Thunder Storms and Neon Signs

Yesterday I visited Cantele's winery in Guagnano (part of the Salice Salentino DOC) in preparation for an upcoming interview with Paolo Cantele for i-Italy Magazine. Umberto Cantele, the man who oversees Cantele's blooming commercial success, gave a full tour to show off his impressive state-of-the-art, carefully cared-for production facility, complete with gravity-propelled transit and underground aging rooms. The Cantele family, whose history in the region begins in the 1950s, constructed these facilities in 2003, and their production has since grown along with their wine ratings.

The weather in southern Italy has been extreme this week, from erratic thunderstorms to hail and floods. The title of this post is the name of an album by Wayne "The Train" Hancock that seems to sum it up. Kristin and I decided to dare the weather anyway and bicycle the 25km from Cantele back to Lecce. We took a train there (bicycle transportation is provided free on all regional trains in Puglia). It has been a week of extremely expressive and beautiful skies, the damp smell of heat and rain, and thunder so loud it sets off car alarms. All of this is wonderful for the grapes.


Umberto Cantele is an individual who likes to engage life through minute particulars. I asked him what the differences and similarities are between Primitivo and Zinfandel and he began by pointing out that there are three different Primitivos even within Puglia: Primitivo di Manduria, Primitivo di Gioia, and Primitivo of Salento. The first two are DOCs, the last is an IGT. Umberto's goal is to exhibit the typicity, the characteristics unique to an individual vineyard, of Cantele's Primitivo. Through their wines, he wants to express the land, the year, and the food of the region.

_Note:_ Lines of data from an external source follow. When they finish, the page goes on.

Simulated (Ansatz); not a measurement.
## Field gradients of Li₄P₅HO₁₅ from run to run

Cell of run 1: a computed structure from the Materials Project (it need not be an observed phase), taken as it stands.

For example, Cantele also produces a Fiano, a white grape usually associated with Campania—in particular, the wine called Lacryma Christi. Cantele is unique in its cultivation of white grape varieties in a red-dominated region. Umberto thinks that the Salento region is perfect for the Fiano grape and my tastebuds agree; it is a supremely balanced wine. Umberto loves the variety for its elegance, but also because it goes extremely well with gamberoni crudi, or raw shrimp, a specialty of nearby Gallipoli. This can be seen as the beginning of an explanation of the differences between Campania and Puglia Fiano wines.

It made me realize that when you taste an particular Italian region's wine you are, to some extent, also tasting its food. It also made me realize, that as a young person, I know nothing. Maybe after forty years I'll know something. Probably by age fifty-five, but maybe not. Some people live their entire lives without learning anything. Socrates, for one.


Umberto knows the soil of the land that he grew up on. He knows how the vegetables taste that grow from that soil and he knows how they should be prepared. Even better, he knows the grapes that grow from the soil, how they are prepared, and how they should taste. Kristn and I got caught in a rain storm on the ride home at around 15km. It caught us by surprise and soon we were laughing at ourselves and kissing on the side of the road. Cars honked and we ran for shelter beneath a few trees. Life teaches you as you go; the important thing is to know how to roll with the punches.

For Umberto, this rain, so late in the season, signifies a potentially incredible year.